Rep. Mike Johnson of Louisiana is the new Speaker of the U.S. House of Representatives.
Johnson led a House effort to support a lawsuit that essentially called for tossing out four states’ votes for President Joe Biden in the 2020 presidential election. With today’s 220-209 vote making Johnson speaker, he is now second in the line of presidential succession — only behind the vice presidential winner of that election, Vice President Kamala Harris.
This is truly disturbing news. On several fronts.
Johnson was the House Republicans’ fourth “speaker-designate,” meaning the person who the caucus chose as their pick for speaker, after Rep. Kevin McCarthy was ousted as speaker three weeks ago. Having a narrow majority, the speaker-designate needed to obtain support from almost all of the Republicans in the floor vote for speaker. None of the prior speakers-designate — Reps. Steve Scalise, Jim Jordan, and Tom Emmer — were able to do so.
Enter Johnson, who was elected with no Republican opposition on Wednesday despite several better-known Republicans being unable to do so. Other journalists — excellent, full-time congressional reporters — will be writing important stories in the coming days about the process that got us here. I am going to focus here, today, in this post, on the extremism that the entire House caucus just voted into the speaker’s chair.

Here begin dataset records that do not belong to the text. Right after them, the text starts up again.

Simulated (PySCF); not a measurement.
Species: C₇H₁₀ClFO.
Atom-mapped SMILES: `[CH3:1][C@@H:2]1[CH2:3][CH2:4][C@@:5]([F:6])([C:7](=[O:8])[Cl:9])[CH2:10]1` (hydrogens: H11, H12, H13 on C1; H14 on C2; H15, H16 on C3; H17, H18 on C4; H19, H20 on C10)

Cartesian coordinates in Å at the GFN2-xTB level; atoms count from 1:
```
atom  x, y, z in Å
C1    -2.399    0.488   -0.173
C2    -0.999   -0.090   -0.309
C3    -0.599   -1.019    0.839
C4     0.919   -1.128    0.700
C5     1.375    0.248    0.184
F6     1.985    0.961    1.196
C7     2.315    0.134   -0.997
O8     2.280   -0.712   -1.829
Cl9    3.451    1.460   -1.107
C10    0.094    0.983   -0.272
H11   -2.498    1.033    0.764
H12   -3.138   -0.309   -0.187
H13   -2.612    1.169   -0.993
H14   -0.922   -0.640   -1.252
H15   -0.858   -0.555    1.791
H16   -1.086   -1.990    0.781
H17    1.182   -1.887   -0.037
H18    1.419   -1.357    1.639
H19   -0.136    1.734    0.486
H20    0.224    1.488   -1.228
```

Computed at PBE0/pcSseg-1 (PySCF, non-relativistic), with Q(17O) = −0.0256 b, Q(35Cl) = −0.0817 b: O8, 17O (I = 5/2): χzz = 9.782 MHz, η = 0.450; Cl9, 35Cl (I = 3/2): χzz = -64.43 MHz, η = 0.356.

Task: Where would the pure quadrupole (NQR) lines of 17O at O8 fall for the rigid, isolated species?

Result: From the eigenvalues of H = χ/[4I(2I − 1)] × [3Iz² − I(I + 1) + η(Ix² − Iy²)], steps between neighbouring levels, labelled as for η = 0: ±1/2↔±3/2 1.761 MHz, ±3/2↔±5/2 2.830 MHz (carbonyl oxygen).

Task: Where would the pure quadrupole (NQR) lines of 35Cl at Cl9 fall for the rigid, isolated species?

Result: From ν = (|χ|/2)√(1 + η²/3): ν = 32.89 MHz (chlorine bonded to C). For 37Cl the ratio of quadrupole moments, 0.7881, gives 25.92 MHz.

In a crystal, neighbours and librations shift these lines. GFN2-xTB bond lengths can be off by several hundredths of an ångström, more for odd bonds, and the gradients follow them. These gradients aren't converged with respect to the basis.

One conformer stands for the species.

Johnson has been in Congress for less than eight years and was virtually unknown outside of D.C. and home before this week. He is, however, an extremist within a caucus of extremists.
Johnson was a key Trump supporter in the House seeking to get the Supreme Court to take Texas’s ridiculous challenge to other states’ elections, a fact that he did not want to discuss on Tuesday night.
As reported by The New York Times, Johnson sent an email to all of his Republican colleagues on Dec. 9, 2020, asking for other House members to sign an amici brief supporting Texas in the case. Remember, this was more than a month after the Four Seasons Total Landscaping news conference and weeks after the Rudy Giuliani-hair-dye news conference.
Describing his having talked with Trump about the case and brief, Johnson wrote that Trump would ”be anxiously awaiting the final list [of signatories] to review.”
He got 125 other House members on the brief, which bore his name on the cover.
In the brief, the lawmakers did not just support the filing of the complaint, they also supported Texas’s request for a preliminary injunction. What does that mean? Texas was asking for an injunction barring Georgia, Michigan, Pennsylvania, and Wisconsin “from taking action to certify presidential electors or to have such electors take any official action—including without limitation participating in the electoral college or voting for a presidential candidate—until further order of this Court.”
It was a lawsuit to toss out the votes of four states.
And the new House Speaker got more than half of the House Republican caucus to support that request.
The Supreme Court rejected the case completely on Dec. 11, 2020. Only Justices Sam Alito and Clarence Thomas issued a brief statement noting that they believed the court had to take the case — a question about whether the court had discretion to reject it completely — but even they stated publicly that they would not have granted the preliminary injunction request.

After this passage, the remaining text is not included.